I was on the verge of cutting my impending vacation short, so as not to miss Commissioner Randy Leonard's upcoming report on the state of Portland's police bureau. The report was due to Mayor-elect Sam Adams on September 9—right in the middle of my two weeks sojourn. (Great timing, guys!)
Given Leonard's recent power scuffles with Police Chief Rosie Sizer—and his potential takeover of the bureau under Adams' mayoral tenure—the report was no doubt going to be a doozy.
Lucky for me, Leonard sent out a draft of the report on August 28, following records requests from this paper and others. (The more likely motivation for releasing a draft, however, was to pressure Mayor Tom Potter and Sizer to comment on the damn thing ASAP, so Leonard can get to work on the final version. Mission accomplished: Just hours after Leonard released the draft, Potter released his comments.)
And as "dooziness" goes, the report did not disappoint. Though Leonard starts off on the right foot, lauding Portland's cops as being "among the most professional, creative, and progressive police officers employed by any city in the United States," he quickly digs into management and leadership issues that he says are squashing morale at the bureau.
The 16-page report details things like the "diluted" vision of community policing, "poor internal communication" that "[results] in a decision making process that lacks street officer input," and an "almost exclusively reactive" media relations and public outreach strategy.

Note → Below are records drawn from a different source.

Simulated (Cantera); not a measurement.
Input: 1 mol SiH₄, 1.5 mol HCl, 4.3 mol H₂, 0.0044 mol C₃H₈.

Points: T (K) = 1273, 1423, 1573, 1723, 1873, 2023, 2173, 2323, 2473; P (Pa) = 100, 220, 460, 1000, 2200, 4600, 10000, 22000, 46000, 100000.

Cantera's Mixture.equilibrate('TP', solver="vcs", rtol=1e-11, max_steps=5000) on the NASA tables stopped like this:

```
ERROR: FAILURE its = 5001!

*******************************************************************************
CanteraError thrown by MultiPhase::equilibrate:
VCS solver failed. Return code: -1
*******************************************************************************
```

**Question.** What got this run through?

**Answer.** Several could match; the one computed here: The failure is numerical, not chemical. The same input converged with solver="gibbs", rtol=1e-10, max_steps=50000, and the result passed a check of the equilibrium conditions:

He also tackled problems with "minority community engagement" and racial profiling—two areas the department needs to take more seriously. Leonard notes that while not everyone agrees that racial profiling exists, "even the perception of racial profiling is a problem for the City."
In closing, Leonard sums it up: "In my view, if the management of the Police Bureau addresses internal issues such as low morale, lack of internal coordination, outdated hiring processes, poor communication, and inflexible budget development and execution, then the Police Bureau's ability to combat external challenges such as increased gang activity, drug-related crimes, and prostitution will improve."
Potter, not surprisingly, stood up for Sizer, and attacked Leonard's report. "Overall, I am concerned with the tone and depth of any report that makes such sweeping statements about a number of important issues, including such difficult-to-quantify issues as morale."
Given the mayor's intense comments, Adams has extended Leonard's final due date—until, thankfully, after I return from vacation. See ya in a few weeks.